The biggest “problem” with Twitter is that it requires patience. People don’t just follow you for craps and giggles.. they want engagement; a REASON to buy into YOU. Forced chatter, only putting up links or building your numbers just for the fun of it is really someone who doesn’t understand the point behind Twitter to begin with. As always Amber… great stuff.
I am selfish and objective, I don’t work on Social Media, therefore, I follow exactly the subjects that I like (IT, finance, fashion, trance music, etc). Some times I get 20 new followers in a day, sometimes I lose 20, but I use Twitter to please myself and not others.
I’ll instigate. How much of this is Twitter (corporate)’s Fault? In their quest to remain relevant against FB, they’ve been touting number of users and number of tweets, particularly as they recently celebrated an anniversary. How many of those users are bots and how many of those tweets are poorly executed corporate promotions, repeating the same message hourly? Why would Twitter allow an account with 0 tweets, 758 following and 720 following to remain an active account? Who are the 720 followers, and what are they following?
How much of the blame goes to the Social Media industry, that rarely polices itself and sells “you gotta be on the Twitter” and has helped to create “follower frenzy”?
Lastly, much of the blame is on the end user. You wouldn’t hang around with losers that aren’t interesting or don’t have anything important to say in real life, why would you choose to do that online?
“The goal is to get beyond filters.” – this is why Hootsuite is my friend and I get to follow folks like you “beyond the filters” who bring it every time. Thanks for that, btw.
I agree with Jay. Reading blogs and leaving insightful comments is a much better way to bring attention to your services. Twitter can only bring you so far.
Follow @EveryJoke on Twitter…
And follow my personal account.. @KevanGC!
“Solid intent and purpose requires patience. Patience and genuine effort beget initial connections that are weak but mindful. Initial weak connections cultivated with attention and demonstrated mutual interest become strong ones that can be active and vocal.”
This sums up not just my twitter experience, but my online presence as well. It takes patience and genuine effort. I’ve met some incredible people online, Twitter, in particular. From there, I’ve found new blogs, taken the time to comment and engage and in return, see folks commenting on my own blog posts. It’s beautiful. But it also takes time.
I just recently joined an online group that promotes posts automatically based on relationships. I’ve only been at it for about 10 days, but so far, I know it’s not for me. It’s not the organic process that you’ve mentioned here in this post, and it’s not the organic process that I’ve used to build my network so far. I think that approach can work for lots and lots of folks and its intent is awesome: promote bloggers who often aren’t, but for me, I’m going back to organic cultivation!
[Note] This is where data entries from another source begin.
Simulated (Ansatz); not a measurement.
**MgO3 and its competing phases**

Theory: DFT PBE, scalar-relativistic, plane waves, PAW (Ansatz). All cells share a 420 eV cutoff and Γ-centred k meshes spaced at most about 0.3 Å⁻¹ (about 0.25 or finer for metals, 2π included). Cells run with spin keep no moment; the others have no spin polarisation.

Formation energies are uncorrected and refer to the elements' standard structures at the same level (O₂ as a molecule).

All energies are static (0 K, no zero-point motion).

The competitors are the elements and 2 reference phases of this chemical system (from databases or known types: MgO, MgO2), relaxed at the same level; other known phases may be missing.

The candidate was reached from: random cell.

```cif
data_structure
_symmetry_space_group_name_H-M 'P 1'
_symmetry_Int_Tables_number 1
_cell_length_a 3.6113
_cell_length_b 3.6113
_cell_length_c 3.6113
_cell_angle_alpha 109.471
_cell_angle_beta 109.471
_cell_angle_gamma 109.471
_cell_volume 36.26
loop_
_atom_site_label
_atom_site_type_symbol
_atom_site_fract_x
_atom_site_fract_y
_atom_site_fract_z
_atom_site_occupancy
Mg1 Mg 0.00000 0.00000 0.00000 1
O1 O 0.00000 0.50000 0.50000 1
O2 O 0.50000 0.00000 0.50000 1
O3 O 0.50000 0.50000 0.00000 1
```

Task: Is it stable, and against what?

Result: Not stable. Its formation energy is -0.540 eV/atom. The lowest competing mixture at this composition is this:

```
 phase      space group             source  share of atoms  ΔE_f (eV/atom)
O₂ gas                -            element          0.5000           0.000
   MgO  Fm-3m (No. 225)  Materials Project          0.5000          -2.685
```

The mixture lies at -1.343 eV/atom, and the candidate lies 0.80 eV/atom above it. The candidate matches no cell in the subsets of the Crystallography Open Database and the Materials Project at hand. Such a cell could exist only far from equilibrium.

It really has to be about more than the numbers. I remember how excited I was when I hit some magical number –woohoo, I have xxx followers. But who really cares? As you say, a community with substance is much more valuable and certainly more enjoyable to connect with. Each of us can determine what the “substance” needs to be, but if you are all push and no engagement, I will not be returning the follow favor.
Excellent Post Amer! Very interesting insights capture in your post. Must read for all tweeters 🙂
This has been the most common problem specifically in India, where most of the brands of enthusiasts end up doing. I completely agree the number of followers should not matter in any given case. All it should matter is what kind of content contributor are you. Are you contribution to the overall information encyclopedia! I think even having 5000 followers will not make any different to the brand or an individual if they are not contribution to the overall Social Ecosystem. 🙂
Thanks Amber. Just emailed a link of this article to my bosses. We ALL tend to measure success based on Followers
Great article. Twitter has definitely become a “game”. It’s a shame Twitter hasn’t made changes to prevent the spammers that make it hard to know if you have 100 loyal followers or 100 lonely singles looking for a good time.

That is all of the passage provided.